Commercial Real Estate Opportunity: Why 2026 Is the Best Buying Window in 15 Years

The commercial real estate opportunity most investors are missing right now isn’t hiding. It’s sitting in plain sight, marked down, and most people are too scared to look at it.

Ken McElroy has been investing in commercial real estate through multiple cycles. His read on 2026: this is the best buying window since 2010. Here’s the math behind that claim — and what it means for investors who are paying attention.


Why Commercial Real Estate Values Dropped — And Why That’s the Point

The buildings didn’t get worse. The financing environment changed.

When interest rates rose sharply, mortgage payments on commercial properties increased significantly. Higher debt service meant less cash flow reaching investors. Less cash flow meant investors needed to buy at lower prices to hit their return targets. Lower prices meant cap rates went up and asset values went down.

A building that was worth $140 million two years ago is trading at $92 million today. The tenants are the same. The location is the same. The NOI is roughly the same. What changed is the cost of capital — and that change created a commercial real estate opportunity for buyers who can underwrite the deal at today’s rates and still make the numbers work.

This is how commercial real estate cycles have always worked. The math, not the headlines, is what matters.


The Math Behind the Commercial Real Estate Opportunity

Commercial real estate is valued on income, not comparable sales. That makes the formula straightforward:

Total rents − operating expenses − debt service = cash flow

The commercial real estate opportunity right now is that prices have fallen enough in many markets that deals are penciling out from day one — even at current interest rates. You don’t need rates to drop to make money. You need to buy at a price where the existing NOI supports the debt service and still produces positive cash flow.

That’s the screen. If the deal cash flows at today’s rates with today’s rents, you have a margin of safety. If it only works assuming rates drop or rents increase, you’re speculating, not investing.

Run your numbers through the DSCR Calculator before you commit to any commercial deal. If the debt service coverage ratio doesn’t work at current market rates, the commercial real estate opportunity isn’t there yet — regardless of what the seller’s proforma says.


Why the Next 1 to 2 Years Are the Window

The current soft spot in commercial real estate has two causes working together.
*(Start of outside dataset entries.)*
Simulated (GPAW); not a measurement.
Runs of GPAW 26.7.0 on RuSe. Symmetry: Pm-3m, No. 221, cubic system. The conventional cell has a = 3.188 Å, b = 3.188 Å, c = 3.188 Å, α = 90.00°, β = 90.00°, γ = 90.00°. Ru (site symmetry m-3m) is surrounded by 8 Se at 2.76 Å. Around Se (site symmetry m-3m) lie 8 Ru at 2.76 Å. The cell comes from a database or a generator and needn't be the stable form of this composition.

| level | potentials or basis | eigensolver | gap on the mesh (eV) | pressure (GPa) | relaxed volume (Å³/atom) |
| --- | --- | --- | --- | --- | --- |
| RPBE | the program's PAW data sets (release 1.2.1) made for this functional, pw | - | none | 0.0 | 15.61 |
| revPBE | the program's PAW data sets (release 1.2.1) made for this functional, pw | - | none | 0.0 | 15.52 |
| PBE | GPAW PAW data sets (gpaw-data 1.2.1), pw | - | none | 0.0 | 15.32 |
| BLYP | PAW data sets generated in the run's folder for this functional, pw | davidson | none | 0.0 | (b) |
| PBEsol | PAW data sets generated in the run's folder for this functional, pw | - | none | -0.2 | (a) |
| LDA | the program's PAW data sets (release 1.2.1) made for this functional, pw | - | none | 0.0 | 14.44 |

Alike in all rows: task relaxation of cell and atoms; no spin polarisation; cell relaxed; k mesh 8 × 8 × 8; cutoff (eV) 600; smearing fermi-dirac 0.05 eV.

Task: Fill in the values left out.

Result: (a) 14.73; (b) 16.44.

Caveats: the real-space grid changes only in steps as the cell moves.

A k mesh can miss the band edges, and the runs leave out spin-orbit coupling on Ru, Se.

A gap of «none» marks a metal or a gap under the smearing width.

First: the rate shock. Higher borrowing costs hit buyers and existing owners simultaneously. Owners who financed at low rates and now face refinancing at 6%+ are under pressure. Some are selling. Some are in distress. That’s where motivated sellers come from.

Second: the supply wave. Projects that started in 2021 and 2022 — when rates were near zero and developers were optimistic — are now delivering. New supply hitting the market while demand is soft means vacancy is up in some sectors, rents are flat, and landlords are offering concessions to attract tenants.

These two forces together create the commercial real estate opportunity. Prices are down, sellers are motivated, and competition from other buyers is thin because most investors are still sitting on the sidelines waiting for certainty.

According to the Federal Reserve Bank, commercial real estate debt outstanding continues to mature through 2026 and into 2027, meaning distressed seller pressure isn’t going away soon — which is exactly why the buying window remains open.


What to Buy — And What to Avoid

Not every discounted asset is a commercial real estate opportunity. Some are discounted because they deserve to be.

Buy below replacement cost. If you can acquire a building for less than it would cost to build new, you have structural protection. Construction costs have risen sharply — a building that costs $15 million to build today trading at $10 million gives you a margin that’s hard to replicate.

Target population and job growth markets. Soft markets in growing cities are temporary. Soft markets in shrinking cities are permanent. The commercial real estate opportunity is in places where the underlying demand — population, employment, household formation — is still moving in the right direction.

Use fixed-rate debt. The strategy is to buy now, lock in fixed-rate financing, generate cash flow through the soft period, and hold into the next cycle. Real estate typically runs in 8 to 12-year cycles. The current supply overhang is projected to clear by 2027 to 2028 — at which point supply drops, vacancy tightens, and rents move up again.

Avoid deals that only work on paper. If the proforma assumes rents increasing 5% annually or cap rates compressing back to 2021 levels, walk away. The commercial real estate opportunity is in assets that produce cash flow today, not assets that might produce cash flow if everything goes right.


What This Means for Smaller Investors

Most of the conversation about commercial real estate cycles focuses on institutional-scale assets. But the same dynamics play out at every price point.

Smaller mixed-use buildings, neighborhood retail strips, and small office properties in secondary markets are experiencing the same cap rate expansion and seller pressure as the large assets. The commercial real estate opportunity is available at $500,000 just as it is at $50 million — the math is the same, the scale is different.

For investors building portfolios from scratch, the current environment rewards patience on price and discipline on underwriting. Find the market, find the distressed seller, run the numbers at today’s rates, and buy below replacement cost. That combination is what the best commercial real estate opportunity in 15 years actually looks like in practice.

Not financial advice — just someone doing a lot of research and asking a lot of questions.